Where Are You, Chief?

Where Are You, Chief?

DEPARTMENTS

EDITOR’S OPINION

Who or what is leading today’s fire service?

The answers to this question can be as many and as varied as the seat prices on one scheduled flight in today’s deregulated airline business; it depends only on the imagination and information of the answerer.

Most of the groups and associations positioning for the decision-making spotlight in the fire service are really staffing functions that evolved to assist or guide the fire service administrator and his membership. But in the field, command is laid at the feet of the chief. It’s obvious and it’s lonely.

Why, then, should the fire service decision-maker share the political and economic decisions with so many “equals”?

Strength lies in numbers. There are about 32,000 fire departments in the United States. If we were to assume an average of three or four chief officers per department, we’d have to figure there are 90,000 to 120,000 chief officers (leaders) in the United States.

Remarkable! Where are they? The numbers are there, but where is the unified strength?

The International Association of Fire Chiefs, which is meeting in St. Louis in August, has a membership list that has “swelled”. No wonder others are making decisions for us. Where are you, chief?

And just as the nations’ chiefs aren’t making their presence felt as strongly as they could in the largest professional organization representing them, they risk letting their presence be overwhelmed in their own jurisdictions. With the number of fire and other emergency incidents down throughout the country—in some cities by as much as 40 percent— fire departments face competition from other agencies that are racing to the emergency scene. The fire service—the emergency service in this nation—is having its functions usurped by other agencies, whose ineptness at the scene would sometimes be laughable if it weren’t so tragic.

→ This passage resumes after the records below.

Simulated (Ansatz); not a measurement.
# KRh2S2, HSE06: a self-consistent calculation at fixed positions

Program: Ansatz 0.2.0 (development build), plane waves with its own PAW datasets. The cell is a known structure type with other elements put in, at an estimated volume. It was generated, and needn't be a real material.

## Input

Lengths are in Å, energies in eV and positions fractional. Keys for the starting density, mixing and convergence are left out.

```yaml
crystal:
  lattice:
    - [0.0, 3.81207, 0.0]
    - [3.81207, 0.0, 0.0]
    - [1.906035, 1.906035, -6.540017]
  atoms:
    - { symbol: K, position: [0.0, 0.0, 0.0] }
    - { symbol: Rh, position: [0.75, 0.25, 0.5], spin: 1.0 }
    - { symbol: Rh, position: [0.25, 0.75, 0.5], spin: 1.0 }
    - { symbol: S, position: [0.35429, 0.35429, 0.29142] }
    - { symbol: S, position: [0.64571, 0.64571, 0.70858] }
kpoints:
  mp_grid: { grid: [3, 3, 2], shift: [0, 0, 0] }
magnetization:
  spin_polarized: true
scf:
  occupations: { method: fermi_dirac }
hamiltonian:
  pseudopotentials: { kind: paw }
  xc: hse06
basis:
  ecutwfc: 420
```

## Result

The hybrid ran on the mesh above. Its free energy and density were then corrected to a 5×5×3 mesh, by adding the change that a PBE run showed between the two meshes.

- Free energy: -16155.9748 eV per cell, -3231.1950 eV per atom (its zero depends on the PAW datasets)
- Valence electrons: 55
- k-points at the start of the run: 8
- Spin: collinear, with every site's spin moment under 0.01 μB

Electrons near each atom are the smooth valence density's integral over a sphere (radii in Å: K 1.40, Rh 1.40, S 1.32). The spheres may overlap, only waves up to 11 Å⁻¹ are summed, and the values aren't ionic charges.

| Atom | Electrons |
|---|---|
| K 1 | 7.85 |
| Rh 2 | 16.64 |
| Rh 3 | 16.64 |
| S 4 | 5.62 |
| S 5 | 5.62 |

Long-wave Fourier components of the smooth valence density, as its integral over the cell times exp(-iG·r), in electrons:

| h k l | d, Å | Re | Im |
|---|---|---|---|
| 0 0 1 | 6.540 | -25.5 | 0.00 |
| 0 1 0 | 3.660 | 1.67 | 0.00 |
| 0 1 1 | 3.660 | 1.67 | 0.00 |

We know we must alter our way of doing business to take into account the run numbers of today’s world. To do that, we must have leaders— people who actually do the business—to plan, direct, coordinate, and communicate. That business-doer is you, chief!

Numbers do have strength, and strength does beget numbers. The fire service puts you in command in the most difficult of times. Only you can put yourself in command of the easier times. Look toward involvement, toward numbers, toward strength, and toward leading the fire service in all its aspects. Or someone else sure will.